In the recent Southern Baptist Convention (SBC) Annual Meeting in Anaheim, there was debate and a number of questions surrounding the issue of Saddleback Church and women as pastors. I’ve had a number of Oklahoma Baptist pastors contact me asking for comment and clarity, so I thought it might be helpful for me to address the situation.
As with understanding any issue, the best place to begin is with the Bible. In the New Testament, the term for the teaching/shepherding office in the church is “elder” (presbuteros) or “overseer/bishop” (episkopos). The apostle Paul clearly uses these two terms interchangeably in Titus 1, and Luke does the same in Acts 20 describing Paul’s farewell address to the elders in Ephesus. The term “pastor” (poimaino) does not refer to an office in the church, but rather a function of elders (Acts 20:28, 1 Pet. 5:2). Pastoring or shepherding is one of the things that elders do in the church. The exception is in Eph. 4:11 when Paul refers to “pastors” (poimenas), but does so in a list describing functions/gifts. Thus, there is biblical warrant for arguing that the term “pastor” can be used interchangeably with “elder/overseer.”
In the Pastoral Epistles, Paul instructs the young pastors Timothy and Titus that the office of elder is to be held only by qualified males (1 Tim. 2, 3 and Titus 1). Our confession, the Baptist Faith and Message (BF&M) 2000, affirms this scriptural teaching when it states, “While both men and women are gifted for service in the church, the office of pastor is limited to men as qualified by Scripture.” Shepherding/pastoring the congregation as a whole is a function of the office of elder/overseer/pastor and is limited to qualified males according to our confession.
Part of what has created some of the controversy in the SBC regarding women as pastors is the way Baptists have come to use the term “pastor.” It is noteworthy that the 1925 version of the Baptist Faith and Message does not use the term “pastor,” but rather states that offices in the church are “bishops, or elders, and deacons.” However, the 1963 and 2000 versions of the BF&M use the term “pastor.” The reason for this is that the term “pastor” had become synonymous with the office of “elder/overseer” in Baptist life. The difficulty is that in the last few decades, many SBC churches have begun to use the term “pastor” for a number of church staff members who are not qualified to be elders. It would seem to be helpful, therefore, if the term “pastor” was limited to those who are qualified to be elders since this is the meaning of the term in the BF&M.
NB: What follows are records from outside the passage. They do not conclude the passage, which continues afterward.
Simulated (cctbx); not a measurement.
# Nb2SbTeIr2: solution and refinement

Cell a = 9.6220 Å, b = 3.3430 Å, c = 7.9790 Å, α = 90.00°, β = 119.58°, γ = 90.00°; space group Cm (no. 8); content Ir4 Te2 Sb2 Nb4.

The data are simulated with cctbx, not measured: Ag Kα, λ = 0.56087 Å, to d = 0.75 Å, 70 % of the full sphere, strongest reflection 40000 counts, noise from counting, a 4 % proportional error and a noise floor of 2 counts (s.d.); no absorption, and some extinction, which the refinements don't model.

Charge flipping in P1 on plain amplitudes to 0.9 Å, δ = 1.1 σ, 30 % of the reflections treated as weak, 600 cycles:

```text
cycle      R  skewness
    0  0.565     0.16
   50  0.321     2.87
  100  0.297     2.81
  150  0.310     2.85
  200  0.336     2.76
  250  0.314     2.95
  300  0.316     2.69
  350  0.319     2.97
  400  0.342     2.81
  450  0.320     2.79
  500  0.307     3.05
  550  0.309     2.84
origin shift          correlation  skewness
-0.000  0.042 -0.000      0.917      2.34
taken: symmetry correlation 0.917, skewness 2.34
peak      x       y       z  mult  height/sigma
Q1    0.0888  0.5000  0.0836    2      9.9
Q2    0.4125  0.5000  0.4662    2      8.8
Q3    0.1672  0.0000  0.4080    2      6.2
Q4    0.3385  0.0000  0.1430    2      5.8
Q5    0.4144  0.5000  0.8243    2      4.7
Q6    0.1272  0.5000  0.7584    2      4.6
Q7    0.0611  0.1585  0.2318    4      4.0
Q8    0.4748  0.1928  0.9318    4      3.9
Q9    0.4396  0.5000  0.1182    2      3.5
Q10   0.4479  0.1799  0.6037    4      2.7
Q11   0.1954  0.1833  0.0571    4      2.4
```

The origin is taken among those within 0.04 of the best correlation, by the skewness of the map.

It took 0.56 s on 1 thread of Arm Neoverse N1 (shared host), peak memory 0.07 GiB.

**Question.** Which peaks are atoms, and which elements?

Another helpful thing is to recognize the distinction of the office of elder/overseer/pastor and the function of pastoring/shepherding particularly when it comes to ordination. In the New Testament, ordination (or appointing/laying on of hands) was extended to the office of elder and not to any function or gift (Acts 14:23, Titus 1:5). Thus, ordaining someone for a certain function or gift they possess seems to be an extrabiblical practice that can cause confusion about the office of elder/overseer/pastor and those qualified to hold it.
In conclusion, I do not believe there is widespread confusion or departure from the biblical teaching or the BF&M regarding the qualifications of a pastor among Southern Baptists. Any confusion seems to stem from the way some have come to use the term “pastor” in a way not directly correlated to “elder/overseer” and from a lack of separating the office and the function of pastor and pastoring. I believe it is very important to note that one of the dangers in a discussion such as this is that we tend to focus more on what women cannot do in the church as opposed to what they do. Women are undoubtedly gifted and called to ministry. Think about how dependent our churches are on the ministry of women! They serve the kingdom of God in a wide range of capacities. The commands in Scripture to go and make disciples and to serve Jesus’ church are not intended for men only. As we think about this topic of scriptural qualifications for pastor, let’s not forget to appreciate the essential role women play in the ministry of the church.